Satisfying horror movies are difficult to come by in China. Film censors on the mainland frown on the supernatural, nor do they look kindly on serial murders.

In a recent essay inspired by the complicated narrative slight-of-hand that allowed the recent horror film Curse of the Deserted to dodge these sensitive issues altogether, film critic Yang Jian (杨戬) explains how film regulations have handicapped Chinese horror films, not just in the context of world cinema, but when compared to domestic literature and online gaming as well.
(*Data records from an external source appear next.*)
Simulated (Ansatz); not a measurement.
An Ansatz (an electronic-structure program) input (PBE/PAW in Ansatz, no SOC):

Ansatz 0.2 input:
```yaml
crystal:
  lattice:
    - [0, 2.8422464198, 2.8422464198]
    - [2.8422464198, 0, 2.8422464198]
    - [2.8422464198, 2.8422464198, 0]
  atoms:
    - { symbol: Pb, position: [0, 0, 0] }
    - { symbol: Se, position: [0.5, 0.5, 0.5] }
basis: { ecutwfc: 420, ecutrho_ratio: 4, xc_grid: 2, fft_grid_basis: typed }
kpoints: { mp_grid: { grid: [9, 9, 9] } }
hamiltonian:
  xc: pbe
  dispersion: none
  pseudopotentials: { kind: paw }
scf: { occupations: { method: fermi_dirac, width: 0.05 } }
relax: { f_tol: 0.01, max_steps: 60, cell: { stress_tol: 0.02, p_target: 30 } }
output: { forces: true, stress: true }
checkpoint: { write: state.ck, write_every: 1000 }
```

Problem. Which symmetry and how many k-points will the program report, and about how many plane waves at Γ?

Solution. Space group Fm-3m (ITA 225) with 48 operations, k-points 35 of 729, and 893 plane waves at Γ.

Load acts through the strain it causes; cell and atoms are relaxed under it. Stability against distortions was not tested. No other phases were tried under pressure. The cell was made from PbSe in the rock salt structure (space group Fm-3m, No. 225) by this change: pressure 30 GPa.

Curse of the Deserted (荒村公寓) is an adaptation of a best-selling novel by thriller writer Cai Jun, who has had previous experience with having his work neutered on the big screen. For the mainland release of Naraka 19, the 2007 adaptation of Cai’s The 19th Level of Hell (地狱第19层), the title was changed to The 19th Space (第十九层空间) and an alternate ending was tacked on to resurrect the dead characters and erase the mystery.

The horror of the unknown is unavailable to Chinese-language horror films, writes Yang. Movies are forced to come up with devices to explain away the supernatural. In some films, everything was just a dream or drug-induced hallucination. In others, scientific technobabble is awkwardly inserted into the conclusion. Still others wrap the entire plot in a framing story. Regardless of the technique used, these explanations sap the unknown of its power to frighten and prevents Chinese horror cinema from reaching its full potential.

Curse of the Deserted and the Future of Chinese Horror Cinema

by Yang Jian / Sohu

If a horror film desires to succeed at the box office, it naturally requires “artistic truth” rather than undermining its own credibility. Curse of the Deserted, adapted from Cai Jun’s novel of the same name and helmed by Hong Kong director Chi-Leung Law who directs Shawn Yue, Kitty Zhang, and Yue Xiaojun in a predominantly mainland cast, wraps layers within layers like that old chestnut: “Once there was a mountain, and on the mountain was a temple. In the temple was an old monk, who told a young monk a story.”* After several rounds of this, the horror evaporates completely, and it’s obvious that the Film Bureau’s demand for “no ghosts” has cemented the structure of the film. China has countless classic stories and legends, as well as new novels, all of which could be tapped as material for horror films, but the “Regulations on Film Management” and the “Management Provisions on Project Initiation of Film Scripts (Treatments) and on the Examination of Films” have unfortunately restricted the genre’s narrative space.